Saturday, December 26, 2009

I'm Leavin'...On A Jet Plane...

Greetings from 22,724 feet! I made it in the air-wahoo! Now just attempting to get used to the feel of the keyboard on my new Acer computer (thank you Santa!) Waking up at 4:30 am isn't exactly the definition of fun but it's not as difficult when I know in a few short hours I will be in the best place on Earth. I managed, by the grace of God, to get 2 weeks worth of clothing and toiletries in a book bag and a small carry-on bag. My two checked bags are full of Christmas gifts, mail, towels, and school uniforms that have been piling up around the Phillips' home for weeks now. I am sure Mom is glad to see it make its way home to the children!

One of my action packers was 4 pounds over weight. Dad and I got to stand at the counter and shuffle items around and take some out (my Bible of all things) to adjust the weight while several happy and cheerful day-after-Christmas travelers waited so kindly behind us (ok-maybe not quite so kindly-I did catch a few glares and "let me look at you, then my watch, then you again all while taking a big deep breath" stares.)

When we put the lid back on the box and were trying to close it, the latch broke. Thank goodness for heavy duty tape. Let's just pray it holds until I arrive in Guatemala. Standing at baggage claim waiting on a soccer ball here and a Dora book there wouldn't exactly be enjoyable. I'm just going to pray that unlike last time, my bags make it there with me. Given satan's (not capitalized on purpose) lately, however, I don't think anything would come as a surprise at this point. I know something great is going to come out of this trip because there has been some serious battling going on to keep me from it! (You will be happy to hear my Bible did make it with me).
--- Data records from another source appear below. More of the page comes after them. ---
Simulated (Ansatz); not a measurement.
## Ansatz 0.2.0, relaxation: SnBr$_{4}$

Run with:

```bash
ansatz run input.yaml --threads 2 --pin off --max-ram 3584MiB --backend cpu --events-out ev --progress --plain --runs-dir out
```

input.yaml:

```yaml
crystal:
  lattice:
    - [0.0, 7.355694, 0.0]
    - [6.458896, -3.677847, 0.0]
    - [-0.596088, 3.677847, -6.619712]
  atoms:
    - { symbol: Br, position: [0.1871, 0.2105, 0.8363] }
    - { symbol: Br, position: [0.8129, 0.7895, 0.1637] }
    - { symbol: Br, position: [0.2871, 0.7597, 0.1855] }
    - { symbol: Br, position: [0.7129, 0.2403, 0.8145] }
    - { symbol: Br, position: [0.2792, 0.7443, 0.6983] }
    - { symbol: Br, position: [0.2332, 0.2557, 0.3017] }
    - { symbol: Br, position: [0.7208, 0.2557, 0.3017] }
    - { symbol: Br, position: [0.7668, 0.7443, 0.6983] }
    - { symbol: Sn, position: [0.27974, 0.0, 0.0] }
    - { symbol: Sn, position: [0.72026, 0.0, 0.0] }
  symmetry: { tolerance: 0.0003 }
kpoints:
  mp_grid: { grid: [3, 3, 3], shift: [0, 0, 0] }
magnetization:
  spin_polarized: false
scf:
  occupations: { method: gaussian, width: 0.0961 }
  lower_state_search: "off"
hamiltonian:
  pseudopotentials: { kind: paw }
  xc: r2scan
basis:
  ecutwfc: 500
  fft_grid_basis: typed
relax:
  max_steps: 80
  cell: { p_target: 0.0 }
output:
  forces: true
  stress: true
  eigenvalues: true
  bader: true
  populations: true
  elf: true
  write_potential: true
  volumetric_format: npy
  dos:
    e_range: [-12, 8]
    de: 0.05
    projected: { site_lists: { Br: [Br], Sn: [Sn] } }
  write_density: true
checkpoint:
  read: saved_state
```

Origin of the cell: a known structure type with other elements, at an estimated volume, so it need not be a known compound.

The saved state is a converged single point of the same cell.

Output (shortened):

I can't wait to get to Casa Aleluya. This trip seemed like it would never get here and I can't believe I am finally on my way! I am praying that on this trip the Lord will break my heart for what breaks His, teach me to love in a deeper and more compassionate way, and that I will show a genuine love to these children that they will be able to feel. I want to make a impact on their lives, not just be another face that comes through the gates. I pray for opportunities to share the love of Christ and that I will continue to grow and mature as a Christian while I am here.

I miss all of yall and am so blessed for the amazing support group the Lord has placed around me. Every one of you has impacted my life in ways you may never know. Thank you for pouring into me and show Christ's love. Continue to live boldly and loudly for Him.